By now the 2016 Summer Olympics are in full swing and Team America is most certainly kicking some major ass in Rio de Janiero, Brazil. Over the past few days, you have no doubt been barraged with puff pieces during Olympic broadcasts covering the local customs of Brazil’s hardest partying region. Scenes of glistening bodies on Rio’s infamous beaches, samba dancing and copious drinking are surely gracing your television screen making the tropical paradise south of the border seem even more glamorous and desirable for tourism.
What they are likely not telling you is that Brazil is the world’s third largest beer market consuming 3.5 billion gallons of beer annually – that’s more than 62 gallons of beer per capita.
Brewing in Brazil has a long history that dates back to the 1830s when German immigrated to the South American wonderland seeking new opportunities and prosperity. Naturally, the beer-loving Bavarians brought with them a thirst for the frosty beverage and the skills needed to quench that thirst. In 1853, Bohemia Lager began production and became the first mass-marketed brew in the city of Petropolis, Rio de Janiero. Bohemia, now under the ownership umbrella of Anheuser-Busch/InBev, lays claim to being the oldest beer still brewed in Brazil. Later, in the 1880s, Antarctica and Brahma lagers joined Bohemia and together the three brews claimed nearly 98% of the Brazilian beer market.

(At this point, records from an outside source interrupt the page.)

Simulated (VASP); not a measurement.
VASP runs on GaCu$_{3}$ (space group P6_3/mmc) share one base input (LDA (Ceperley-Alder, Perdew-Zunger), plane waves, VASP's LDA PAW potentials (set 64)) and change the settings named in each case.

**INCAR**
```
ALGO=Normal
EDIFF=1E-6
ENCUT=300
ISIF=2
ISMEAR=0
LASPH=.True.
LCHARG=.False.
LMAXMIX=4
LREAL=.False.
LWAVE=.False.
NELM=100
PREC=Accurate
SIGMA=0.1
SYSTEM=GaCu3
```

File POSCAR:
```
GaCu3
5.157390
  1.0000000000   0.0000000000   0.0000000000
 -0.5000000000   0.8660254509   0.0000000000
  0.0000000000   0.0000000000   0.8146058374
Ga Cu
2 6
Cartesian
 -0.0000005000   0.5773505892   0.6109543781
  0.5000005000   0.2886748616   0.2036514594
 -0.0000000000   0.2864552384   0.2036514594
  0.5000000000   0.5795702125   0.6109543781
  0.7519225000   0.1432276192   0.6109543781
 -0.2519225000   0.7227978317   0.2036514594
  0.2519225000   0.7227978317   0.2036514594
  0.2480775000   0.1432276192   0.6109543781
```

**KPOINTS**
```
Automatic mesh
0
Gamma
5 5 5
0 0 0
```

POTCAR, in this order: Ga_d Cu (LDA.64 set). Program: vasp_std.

As is the case in much of the world, mergers and acquisitions ran rampant in the Brazilian beer market. The majority of the market belongs to AmBev, the owner of the Brahma, Antarctica, Bohemia and Skol brands. Brazil’s largest brewer was formed in 1999 from the merger of the two biggest brands, Brahma and Antarctica. In 2004, Ambev merged with Belgium’s Interbrew to form InBev which merged with Anheuser-Busch in 2008 to form the world’s largest brewer, now known as Anheuser-Busch/InBev.
Brazil’s big beer brands are omnipresent in the countries bars, on its beaches and at barbecues. Brazilians consume these light, refreshing lagers everywhere and at almost any time. According to local custom, they are served on draft in small cups at least half full or more of foam supposedly to keep the beer colder longer – it doesn’t, but who can fight long ingrained custom.
Craft beer is making a slow emergence into the Brazilian beer scene and today Brazil sports a few craft breweries and more are coming online all the time. Sure, in the summer heat of Brazil’s tropical climate, an ice-cold – I mean so cold there is a layer of slush at the top of it – lager is perfect to beat the heat but, more and more, craft brewers are taking that venerable style and amping it up with hops infusions and indigenous fruits.
While mass-produced lagers may remain at the top of the heap in Brazil’s beer market, as in the rest of the world, craft beer is slowly chipping away at that mountain. So, as you watch the rest of the Olympic Games, kick back with a cold Brazilian brew and cheer on your favorite athletes.
A few Brazilian beers you can find locally include:
Xingu Black — Cervejaria Kaiser
Black and silky, this Brazilian beauty is rich with dark, roasty flavors of chocolate and coffee. Enjoy with a Brazilian steak for an unforgettable experience.
Palma Louca Pale Pilsner — Cervejaria Kaiser
A smooth representation of a Brazilian pilsner. Keep this one covered in ice as you enjoy beach volleyball from the Rio Olympics.
Brahma — Companhia Cervejaria Brahma
Pale yellow with light, grassy hops, this typical Brazilian lager is also one of its oldest. Slip on a thong swim suit – guys, too – and head out the beach with this buried in ice.